Heineken launches low carbon barley trial

By Rachel Arthur contact

- Last updated on GMT

Pic:getty/petercade
Pic:getty/petercade

Related tags: Heineken, Sustainability, Beer

Heineken UK is looking at how barley can be grown in a more sustainable way to help reduce CO2 emissions.

Barley is a cereal grown around the world, representing the main raw material used in brewing. In conjunction with malt supplier Muntons and supply chain consultancy Future Food Solutions, Heineken UK will start a trial this autumn with 10 Yorkshire farmers. This will cover around 7,000 acres of winter and spring barley, yielding up to 25,000 tonnes of grain – enough for around 300 million pints of beer.

The pilot will focus on a number of sustainable farming techniques including inter-row cropping, growing cover crop mixes including varieties such as phacelia, oil radish and clovers, using less invasive measures to prepare the land and optimising crop nitrogen use.

Outcomes will be measured in terms of the amount of CO2 sequestered by the soil and the reduction in the amount of nitrogen needed to be added to the crop to produce healthy yields.

The barley from the trial will first go to Muntons’ plant at Flamborough, Bridlington (East Riding of Yorkshire), for malting. From there, it will be transported to Heineken’s brewery in Tadcaster (North Yorkshire) where it will be used in the brewing process.

Tackling agriculture's carbon footprint

Agriculture is the second biggest contributor to Heineken’s carbon footprint. This trial is part of a global Heineken programme: the 2040 low carbon farming programme, which has been launched in 10 countries to reduce carbon emissions and capture CO2 in the soil.

Learnings from the Yorkshire pilot will be used to scale the project over the coming years to help contribute to Heineken’s global ambition to reduce emissions from agriculture by 33% by 2030 versus a 2018 baseline, and to achieve a carbon neutral value chain by 2040.

Steven Cann, Director of Future Food Solutions, explained the Yorkshire trial should benefit both Heineken and farmers. “Farmers benefit from improved soil health and lower farm input costs. Spring barley, which is what most brewers prefer, is prone to drought but increasing soil organic matter means the land retains far more water, so the farmers get greater resilience built into their crops. This equates to better crops and better margins.

"Heineken benefits from a more sustainable, more resilient supply chain that will help the business meet its carbon neutrality targets and the consumer enjoys a tasty, refreshing beer in the knowledge that it has had a significantly reduced impact on the environment.”

Matt Callan, Supply Chain Director at Heineken, said: “This trial is very much about ensuring we create a sustainable long-term supply chain that benefits farmers, the planet and biodiversity.

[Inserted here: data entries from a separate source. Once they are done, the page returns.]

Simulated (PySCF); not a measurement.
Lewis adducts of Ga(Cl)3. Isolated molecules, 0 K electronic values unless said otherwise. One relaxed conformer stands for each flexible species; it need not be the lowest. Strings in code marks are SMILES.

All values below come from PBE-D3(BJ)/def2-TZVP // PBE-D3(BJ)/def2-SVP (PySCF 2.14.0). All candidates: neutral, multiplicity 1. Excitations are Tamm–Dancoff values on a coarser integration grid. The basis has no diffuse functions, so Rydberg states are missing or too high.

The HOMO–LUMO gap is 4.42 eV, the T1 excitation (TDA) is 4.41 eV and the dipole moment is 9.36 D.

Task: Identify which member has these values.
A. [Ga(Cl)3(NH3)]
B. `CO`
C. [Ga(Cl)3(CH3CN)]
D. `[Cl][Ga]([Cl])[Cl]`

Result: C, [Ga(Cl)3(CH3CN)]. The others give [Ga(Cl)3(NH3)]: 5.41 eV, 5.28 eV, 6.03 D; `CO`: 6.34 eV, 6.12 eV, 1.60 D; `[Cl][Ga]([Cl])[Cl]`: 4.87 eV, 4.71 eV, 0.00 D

“Agriculture is the second biggest contributor of our carbon footprint and with our new ambition to hit carbon neutrality through our entire value chain by 2040, tackling this part of our footprint is key. This is the reason we have partnered with Future Food Solutions and Muntons. They help farmers to integrate a range of innovative ideas into their processes to reduce carbon emissions and improve soil health; exactly the things we need to make our barley more sustainable.”